Anna is 5-foot-3; Percy was maybe 5-9. It's the only explanation for the stories that Anna and Peggy can imagine. Anna eventually turned the bells upside down and took to planting flowers in them. But even now, the stories persist. Ridiculous stories. Only a handful of people understand how hurtful they are to Anna.

Rick Heimtold, a 20-year-old cadet with Colerain Township police, has heard the stories.

'You mean the ones about munchkinland?' he said.

'Yeah, I used to go looking for it. We all did, back in high school. There were supposed to be little people there. And if you came around where they lived, they'd throw rocks at you. Those were the stories, anyway.

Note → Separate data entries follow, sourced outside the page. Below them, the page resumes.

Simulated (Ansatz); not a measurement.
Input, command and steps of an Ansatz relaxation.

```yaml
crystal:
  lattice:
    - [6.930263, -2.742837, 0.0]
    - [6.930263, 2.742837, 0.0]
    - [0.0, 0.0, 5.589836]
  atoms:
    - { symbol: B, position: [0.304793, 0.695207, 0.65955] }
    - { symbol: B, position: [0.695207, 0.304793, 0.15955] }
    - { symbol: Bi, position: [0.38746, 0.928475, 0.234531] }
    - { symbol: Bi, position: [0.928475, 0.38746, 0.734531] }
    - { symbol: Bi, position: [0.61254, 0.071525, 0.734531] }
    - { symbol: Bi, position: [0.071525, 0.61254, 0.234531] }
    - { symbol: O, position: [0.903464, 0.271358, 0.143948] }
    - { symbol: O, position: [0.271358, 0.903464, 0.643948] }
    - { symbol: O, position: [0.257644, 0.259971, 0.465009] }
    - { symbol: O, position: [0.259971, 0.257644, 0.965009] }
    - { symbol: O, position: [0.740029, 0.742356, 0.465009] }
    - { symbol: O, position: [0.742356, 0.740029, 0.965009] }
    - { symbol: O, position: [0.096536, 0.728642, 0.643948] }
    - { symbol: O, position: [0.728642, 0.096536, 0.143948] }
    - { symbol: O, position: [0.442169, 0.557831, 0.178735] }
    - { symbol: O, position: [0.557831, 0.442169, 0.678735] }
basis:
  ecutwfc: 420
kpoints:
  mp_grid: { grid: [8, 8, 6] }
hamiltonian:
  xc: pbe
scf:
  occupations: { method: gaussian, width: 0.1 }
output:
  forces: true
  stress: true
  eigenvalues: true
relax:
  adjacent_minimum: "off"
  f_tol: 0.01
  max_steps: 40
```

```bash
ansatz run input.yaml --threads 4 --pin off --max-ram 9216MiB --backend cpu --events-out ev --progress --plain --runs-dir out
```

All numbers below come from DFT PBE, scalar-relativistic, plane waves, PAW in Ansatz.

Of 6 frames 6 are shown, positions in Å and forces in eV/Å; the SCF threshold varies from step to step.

'So kids were always looking for it. Sometimes, you'd find it. Sometimes, you didn't. But there's all kinds of stories about little people living there.'

They show up in the middle of the night in their cars, looking for Munchkins and behaving in the crummiest possible manner. If school's out, Anna has learned she can pretty well figure on a carload of them showing up the night before, screaming and yelling, making a ruckus, sometimes vandalizing her buildings and hollering obscenities.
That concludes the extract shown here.